Why you are unemployed


By Neil Patrick

This morning, I have been catching up with Stefan Molyneux. In case you don’t know him, he is the host of Freedomain Radio, which is billed as ‘the most popular philosophy show in the world’.

Here is part 2 of his series of broadcasts, entitled, ‘Why you are unemployed’.

If you are unemployed, you may not care very much why, just what you can do to change it. So, if this is how you feel, I’ll save you wasting your time and suggest you don’t watch the film below (or even bother to read the rest of this post). There are no solutions or tips here about how you can change your situation. I've posted plenty of more practical advice about this elsewhere on this blog.

But if you want to get some thought provoking ideas about why jobs are getting scarcer and why the US is struggling to create well paid jobs, there are answers, or at the very least hypotheses to be found here.
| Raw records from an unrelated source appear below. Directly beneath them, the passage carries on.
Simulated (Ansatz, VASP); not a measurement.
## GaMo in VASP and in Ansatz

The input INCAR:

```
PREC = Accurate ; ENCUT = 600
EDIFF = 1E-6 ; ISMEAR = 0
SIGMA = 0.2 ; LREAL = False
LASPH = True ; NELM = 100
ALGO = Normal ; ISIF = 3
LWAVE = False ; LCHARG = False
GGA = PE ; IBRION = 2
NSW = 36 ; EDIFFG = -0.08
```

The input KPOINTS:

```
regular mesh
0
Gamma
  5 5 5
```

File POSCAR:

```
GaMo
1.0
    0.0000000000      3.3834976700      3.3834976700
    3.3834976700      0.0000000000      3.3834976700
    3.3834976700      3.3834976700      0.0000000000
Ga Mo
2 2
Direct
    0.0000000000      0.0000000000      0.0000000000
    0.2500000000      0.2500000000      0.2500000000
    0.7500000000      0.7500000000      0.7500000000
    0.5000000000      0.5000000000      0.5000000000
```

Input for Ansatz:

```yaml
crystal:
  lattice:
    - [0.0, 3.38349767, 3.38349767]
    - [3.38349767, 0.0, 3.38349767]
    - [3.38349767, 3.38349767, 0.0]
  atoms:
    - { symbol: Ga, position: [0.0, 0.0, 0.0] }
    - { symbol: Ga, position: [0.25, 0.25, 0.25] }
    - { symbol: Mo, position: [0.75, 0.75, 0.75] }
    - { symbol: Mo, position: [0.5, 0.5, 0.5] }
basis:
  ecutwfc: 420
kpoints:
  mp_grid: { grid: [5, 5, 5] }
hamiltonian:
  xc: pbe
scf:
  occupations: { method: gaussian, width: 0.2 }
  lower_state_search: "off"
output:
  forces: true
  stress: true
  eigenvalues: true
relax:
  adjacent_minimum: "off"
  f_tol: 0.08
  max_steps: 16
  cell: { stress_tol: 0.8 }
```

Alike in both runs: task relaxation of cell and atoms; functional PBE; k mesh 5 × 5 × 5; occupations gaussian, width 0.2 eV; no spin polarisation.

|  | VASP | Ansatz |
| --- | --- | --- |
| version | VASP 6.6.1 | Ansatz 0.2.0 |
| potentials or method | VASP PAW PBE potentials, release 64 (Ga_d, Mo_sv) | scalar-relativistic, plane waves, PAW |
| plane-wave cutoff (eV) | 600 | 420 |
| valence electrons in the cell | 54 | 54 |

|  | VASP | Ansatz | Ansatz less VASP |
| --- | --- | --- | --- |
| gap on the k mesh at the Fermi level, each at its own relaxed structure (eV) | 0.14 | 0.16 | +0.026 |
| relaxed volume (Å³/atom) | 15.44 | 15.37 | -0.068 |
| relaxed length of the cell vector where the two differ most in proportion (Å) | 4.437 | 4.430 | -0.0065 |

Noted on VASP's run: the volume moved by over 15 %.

And these are not the usual suspects like greed and corruption. Or QE and state subsidies of banks. Or even the damaging effects of low cost overseas labor. Stefan makes the point and it’s persuasive I think, that greed and corruption have always been part of human behaviour and they are no more prevalent today than they were in previous generations when professional working people in the US could expect a much better standard of living. It seems fair to assume that something else is at work today.

Stefan Molyneux
 Credit: Frank Licorice


I certainly agree with him that the idea that we live in freedom is a complete myth. If we were truly free, would we be sent to jail if we didn't pay our taxes? If we were free, would we be forced to adhere to the endless rules that our governments impose upon every aspect of the lives of honest hard working people?

Stefan has been described as an anarcho-capitalist philosopher. This means that he supports the free market as the best way of efficiently (and fairly) distributing wealth throughout society. The anarcho bit relates to his beliefs that state interventions in people’s live should be minimized and that the roots of all our problems today lie in over-extended state power and its endless appetite to extract wealth from citizens in the form of taxation and control. He sees this as a vicious circle that has got completely out of hand. He believes that our governments in the US and the west in general have become defacto fascist empires. And like all empires, they exert control and protect their power through the exertion of violence. Not necessarily bloody violence within their borders, but repression nevertheless in the form of taxes, coercion and the threat of imprisonment.

So watching this won’t help you get a job. It might though give you some new ideas about WHY you can’t get one and help you appreciate why it really isn't your fault.

Stefan claims that philosophers are not interested in supporting any political position. That they are only interested in finding the truth. I’ll let you decide for yourself whether or not you think THIS is the truth.